Bachelor of Arts (BA), International Bachelor of Arts (iBA)
Expand your understanding of world cultures and the diversity of human experience.
Our program devotes particular attention to the ways in which peoples from various times and places have expressed cultural values, practices, and ideas of a philosophical, religious, moral, political and aesthetic nature. Our courses foster a critical approach to reading and research that, in helping students learn to identify and question preconceived assumptions and values, allows them to engage with and appreciate the interrelationships between diverse value systems. In turn, students develop a critical understanding of the human and of human community.
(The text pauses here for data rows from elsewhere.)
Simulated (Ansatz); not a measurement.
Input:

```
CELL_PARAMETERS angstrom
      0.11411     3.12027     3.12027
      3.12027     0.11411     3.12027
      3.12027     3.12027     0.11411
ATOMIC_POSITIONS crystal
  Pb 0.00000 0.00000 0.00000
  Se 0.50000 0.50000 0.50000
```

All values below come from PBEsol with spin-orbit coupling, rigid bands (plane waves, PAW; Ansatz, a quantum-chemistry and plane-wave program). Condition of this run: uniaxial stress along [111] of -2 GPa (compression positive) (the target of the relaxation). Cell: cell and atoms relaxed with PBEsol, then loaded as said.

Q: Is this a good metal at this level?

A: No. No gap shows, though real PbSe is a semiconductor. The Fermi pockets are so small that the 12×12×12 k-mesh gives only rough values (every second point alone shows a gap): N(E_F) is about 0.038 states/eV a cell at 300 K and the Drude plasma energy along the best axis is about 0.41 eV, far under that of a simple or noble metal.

Our graduates have pursued careers in teaching, law, journalism, creative writing, editing, publishing, digital media and much more.
Our core program offers a wide array of courses across a variety of humanities disciplines. Students can focus their degree by specializing in one of our four streams: Power, Diaspora, Race; Arts, Material and Popular Cultures; Digital, Technological, Natural Worlds; Texts, Contexts, Interpretations.
What you’ll learn
- To understand and appreciate the rich diversity of human cultures over time and across the globe.
- To identify and question the assumptions, principles, values and ideas of the cultures and communities they study.
- To acknowledge and examine their own beliefs and values as they explore diverse cultures and their forms of expression.
- Engage with acclaimed authors by participating in our Canadian Writers in Person series.
- Enrol in HUMA 3207/CLTR 3150 Doing Culture: Narratives in Cultural Production, a course that pairs students with art institutions across Toronto to conduct community-based research.
- Take our Cross-Campus Capstone Classroom course, the winner of the 2019 Airbus Global Engineering Dean's Council Diversity Award.
This is an integrated field of study that brings several disciplines together - such as history, literature, religion and expressive arts. In a single course, you may be studying an Ancient Greek epic in one week, and in the following week be thinking about how access to perpetual information has changed the way you that interact with the world. These teachings help you to develop career paths, and employers want the skills that humanities students gain.